Aquino hit for embracing paramilitary group in Cordillera

By ARTHUR L. ALLAD-IW
Northern Dispatch

Main Story: Aquino’s Sona, all form, no substance – Bayan

Sidebar: “Wang-wang Sona: too much noise, too little substance” – KMU

Sona 2011 has little to report, less to look forward to – Ibon

BAGUIO CITY – Aside from his total failure to uplift the situation of Cordillera indigenous peoples, the Cordillera Peoples’ Alliance (CPA) said President Benigno S. Aquino III has no regard for victims of human rights violations when it accommodated, as its economic partner in the region, “a paramilitary group known for its record of killing civilians.”

CPA secretary general Abigail Anongos said Noynoy Aquino, like his mother Corazon Aquino, embraced the Cordillera People’s Army (CPLA) and gave the thumbs up for the armed group to be “converted” into a socio-economic group.

The CPLA is the armed ground founded by the late Conrado Balweg. But after its peace talks with the government, progressive groups such as the CPA said the CPLA has turned into a paramilitary group being supported by the AFP and the government. CPA, on the other hand, is the oldest regional federation of indigenous community organizations, which was founded in 1984, and counts more than 100 community and sectoral organizations in its membership in the region.
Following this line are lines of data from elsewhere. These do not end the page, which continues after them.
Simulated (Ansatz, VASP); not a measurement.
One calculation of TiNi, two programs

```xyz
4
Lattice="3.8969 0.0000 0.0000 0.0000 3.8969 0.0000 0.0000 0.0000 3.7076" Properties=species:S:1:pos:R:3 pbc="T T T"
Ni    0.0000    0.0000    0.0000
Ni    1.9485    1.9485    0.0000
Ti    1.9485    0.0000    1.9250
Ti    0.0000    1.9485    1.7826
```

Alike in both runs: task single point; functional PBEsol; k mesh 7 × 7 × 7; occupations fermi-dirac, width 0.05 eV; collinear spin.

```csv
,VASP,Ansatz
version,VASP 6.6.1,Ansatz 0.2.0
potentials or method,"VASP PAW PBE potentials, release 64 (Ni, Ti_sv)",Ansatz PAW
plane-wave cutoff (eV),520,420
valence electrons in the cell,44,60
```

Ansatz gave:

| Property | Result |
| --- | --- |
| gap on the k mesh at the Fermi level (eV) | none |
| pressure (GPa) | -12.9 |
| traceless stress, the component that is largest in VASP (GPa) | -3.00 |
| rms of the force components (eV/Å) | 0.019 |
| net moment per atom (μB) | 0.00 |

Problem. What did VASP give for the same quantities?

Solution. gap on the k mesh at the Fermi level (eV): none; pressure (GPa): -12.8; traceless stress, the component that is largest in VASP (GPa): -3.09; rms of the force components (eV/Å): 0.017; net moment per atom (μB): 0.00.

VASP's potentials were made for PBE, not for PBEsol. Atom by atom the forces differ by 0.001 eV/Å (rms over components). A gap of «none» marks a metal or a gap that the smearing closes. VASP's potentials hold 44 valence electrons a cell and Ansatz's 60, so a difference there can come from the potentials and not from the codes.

Anongos added that CPLA officials were given privilege positions during the time of his mother who issued Executive Order 220. EO 220 created the Cordillera Administrative Region (CAR); the Cordillera Executive Board (CEB); and Cordillera Regional Assembly (CRA) which were controlled by the Cordillera Bodong Administration (CBAd), CPLA’s political arm. It was dissolved during the time of former president Joseph Estrada due to the demand of various sectors on alleged ineffectiveness and corruption.

Aquino repeated history. “We are very disappointed,” Anongos said. The CPA actively lobbied for the regionalization of the Cordillera provinces, and during the 1986 Constitutional Commission for the incorporation of a provision for the autonomous region of the Cordillera.

The provision now mandates for the autonomous regions of the Cordillera and Muslim Mindanao.
She added that the CPLA had committed various crimes and gross human rights violations.

“This same paramilitary group is the one accountable for the extrajudicial killing of CPA leaders and organizers like Ama Daniel Ngayaan and Romy Gardo?and yet, Aquino’s mother, Cory Aquino, integrated the CPLA into the Armed Forces of the Philippines (AFP) during her term,” CPA said in its statement issued in time for Aquino’s State of the Nation Address (Sona). Ngayaan, a tribal leader of Tanglag, Kalinga was abducted by CPLA and his remains were never located up to this day. Gardo was a Tinggian youth leader who was murdered by the CPLA. Justice has never been served to the families of these CPA leaders.

Cordillera remains a mere resource base to government, CPA said. “The ancestral domain is a resource base where the plunder and exploitation by large multinational mining and other destructive projects continue unabated,” the group said.

It noted that the mining industry was further liberalized under Aquino, with mining investments having increased by 65 percent in 2010 alone. Since March 2011, approved mining agreements at a nationwide scale now reach 785, while mining concessions increased to cover 1,042.531 hectares compared to 782 hectares in 2009.

More than 200 applications were endorsed and approved under Aquino, and five of the 23 priority mining projects across the country are in the Cordillera. Of the Cordillera, total land area of 1.8 million hectares, close to a million is covered by mining tenements, according to the CPA.

Aside from mining are projects to tap the region’s energy resources. Five geothermal projects are in the offing: the Acupan and Daclan projects in Benguet, the Buguias-Tinoc project in Benguet and Ifugao, the Mainit-Sadanga project in the Mountain Province and the Kalinga project.

The last is the biggest, involving substantial portions of the municipalities of Tinglayan, Pasil, and Lubuagan, being undertaken by the global energy giant Chevron, which has a clear track record violating indigenous peoples’ rights in the Amazon, CPA added.

These developments pose serious threat to the Cordillera region, which is the watershed cradle of Northern Luzon,” the CPA said, adding that that the only source of the indigenous peoples livelihood, their ancestral lands, will be destroyed.

CPA also deemed that with Aquino’s Oplan Bayanihan, intense militarization continues in the region. Operations of the 501st, 502nd and 503rd Brigades, all under the 5th Infantry Division resulted in the destruction of properties, bombings, shelling, sexual abuse, illegal search and seizure; threats, harassment and intimidation; illegal arrest and detention, and encampment.

“It is true that one year is not enough for any president to resolve social and economic woes of the country – but one year is enough to create building blocks for genuine reform and set strategic directions for the Filipino people’s interests. Aquino has simply failed to do this, and many were blinded with hype and rhetoric. What is clear is a year after the Aquino presidency, it tolerates and licenses corruption, human rights violations and further marginalizes the majority of the Filipino people,” CPA said.